This blog is a collection of my thoughts and experiences from ten years as a skate dad. For those of you sitting with your jackets in the bleachers, first I salute you, but second I want to give you an honest sense of what you are in for and what to expect. Ice skating is both a trying and a glorious sport, but it doesn't happen without the special group of folks who cheer, support, and console the participants. This is dedicated to you.


Thursday, February 27, 2014

- crash dynamics


Somehow as kids grow up through the ranks of learning to skate -- as they go from swizzles to stroking to spins -- they gradually gain a sense of rink and positional location awareness.

Skaters seem to crash into and clip the boards more frequently than they run into one another, but that latter possibility is always looming. It seems to weigh more on the minds of the parents though than the skaters.

Of course falling on the ice is as much a part of skating as lacing up your boots. Indeed part of the learning process is also learning how to fall safely, without causing too much damage. Naturally it is best to learn this skill when you are little.

Once you grow into a competitive skater you spend half of your time skating backwards. This makes for a bit of a challenge if you want some ice time in a public session amongst the newbies and the amateurs.
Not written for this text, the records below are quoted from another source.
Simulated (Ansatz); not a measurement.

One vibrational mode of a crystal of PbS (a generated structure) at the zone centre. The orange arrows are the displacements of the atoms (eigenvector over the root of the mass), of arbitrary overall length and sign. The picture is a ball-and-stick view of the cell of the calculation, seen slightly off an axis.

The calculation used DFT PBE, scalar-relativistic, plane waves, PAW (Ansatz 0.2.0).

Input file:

As a parent it seems I spend a good one third of my time telegraphing concern about an impending crash; I haven't a clue if this is actually useful to my daughter, but it is part of the crash dynamics, and it seems to be the general background concern of most of the newbie parents at the rink.

Sunday, February 2, 2014

- tribute


For variety I like visiting other rinks: it's not only different scenery but also for the different culture. The kids at each rink tend to reflect the attitudes of the surrounding neighborhoods. Some are more serious, others are more recreational. A couple times a year I hop over the hill to visit Culver Ice, a rink that feels like a mid-50's design. It's been on Sepulveda as long as I can remember. The covered entry porch is topped with a nine foot Sonja Henie and the old asphalt parking lot sprawls in the back. After entering the front click-lock glass door and passing through the plastic hanger vertical freezer slits you are in the rink proper, greeted by the powder blue and white color scheme, beat up dark green wooden bleacher-style benches, and white acoustic soundboard ceiling tiles.

My daughter had skated here in competition a couple of times. Hearing that they had lost their lease, I ventured down for a final visit yesterday. It was a full house at the Culver Rink, no spots were left in the parking lot, and the folks in line out front had bittersweet feelings all around. Lots of them were reminiscing with sad hearts. Most people were taking photos. Last photos. I bought a Culver Ice T-shirt for 20 bucks from a table outside.

Inside the rink most of the older skaters were sitting quietly with their private thoughts and a tightly controlled velocity of reminiscing so they wouldn't break out in tears. This tempered though with a quiet joy for what they had here and the future joy of the little tikes on the ice who don't know any better.

In the gloss-white warm up room the theatre on ice suits up for one last go of it. I wonder and worry about the skate coaches here, their head shots still smiling on the wall, as to where they will go. The gal at the skate rental counter is glassy eyed. The rink handyman with the brown round wool-knit skull cap gives me a nod of recognition.

After a very packed public session the announcer invites us to stay for a tribute performance. Zamboni resurfaces. I can't say the theatre is a high production affair -- just some inexpensive costumes and a few run throughs of some formation skating. Four or five groups take to the ice one after each other, grouped by age and skill. A local news cameramen stands on the ice to film. At the end of the show they unfurl a large banner of We (heart) Culver Ice signed by all eighty some skaters. After all the skaters take their final bow the choreo director says a heartfelt thanks, her voice breaking with emotion.

They clear the ice and open up for another public session. Many of the theater skaters join the public skate, still in costume. I leave with teary eyes and walk along Sepulveda. All the adjacent businesses, the urbane eateries, the pet groomers, Tanners coffee, the model train store, continue along unperturbed.